The other day I was out to lunch with a few of my caucasian coworkers when out of nowhere this woman walks up to me and asks if she could talk to me privately for a second.
I was a tad bit taken aback because she came towards me so abruptly, and not to mention it was totally awkward. My coworkers and I gave each other sideways quizzical glances before I agreed to step to the side and talk to her.
However, all she asked me was who did my sew in because it looked bomb! I was slightly confused, so I asked her if she was serious. At first, I thought this was some kind of joke, because, after the way she made such a scene, I thought she was about to tell me she saw my man cheating on me or something.
Either way, she was serious. I ended up telling her that it wasn’t a sew in and that it was a high-quality lace front wig*, and then gave her all the information on how and where she could order one.
I walked back to my table with my work friends, and they all asked me what was up…. I lied and told them that she thought she knew me but had the wrong person.
Wow. I mean, I don’t even think I thought before the lie blurted out of my mouth, but it was evident that either projection had occurred, or did I too think it was taboo to talk about black hair in front of white people.
I got home that evening and immediately took the topic to my group chat. I mean, I really couldn’t believe what had happened, and especially how I reacted.
Like good friends do, they all agreed that they too would have probably reacted the same way when it came to reporting back to their coworkers. I mean we’ve all had those awkward unwanted “can I touch your hair” or “so how does your hair curl like that” conversations.

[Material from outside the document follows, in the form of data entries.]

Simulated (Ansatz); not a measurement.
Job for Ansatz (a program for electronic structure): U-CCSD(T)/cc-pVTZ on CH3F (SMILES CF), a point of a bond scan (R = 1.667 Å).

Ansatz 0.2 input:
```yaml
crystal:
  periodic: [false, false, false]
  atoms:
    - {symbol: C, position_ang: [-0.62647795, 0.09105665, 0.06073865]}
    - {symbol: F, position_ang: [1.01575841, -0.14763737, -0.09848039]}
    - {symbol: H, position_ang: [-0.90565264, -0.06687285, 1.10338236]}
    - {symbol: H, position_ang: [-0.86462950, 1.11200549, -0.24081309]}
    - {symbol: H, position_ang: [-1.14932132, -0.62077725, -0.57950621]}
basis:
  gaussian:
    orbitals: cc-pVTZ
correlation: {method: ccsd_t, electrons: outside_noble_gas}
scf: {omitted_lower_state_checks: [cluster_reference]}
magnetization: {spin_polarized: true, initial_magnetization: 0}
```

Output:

I will say, though, that if I could do it all again, I would have been upfront with my coworkers. I think hiding the discussion black hair or tip-toeing around it just perpetuates the problem, and doesn’t solve it.
Jamila Wilburn says
I don’t like to because I can’t stand explaining my hair like its some foreign object
Dee-Lila Sharp says
I’m Vietnamese and Afro American. My hair is my thing. I find it hard to discuss my hair issues with white women. They just don’t get it. Or they ask really stupid questions about my hair; and won’t shut up.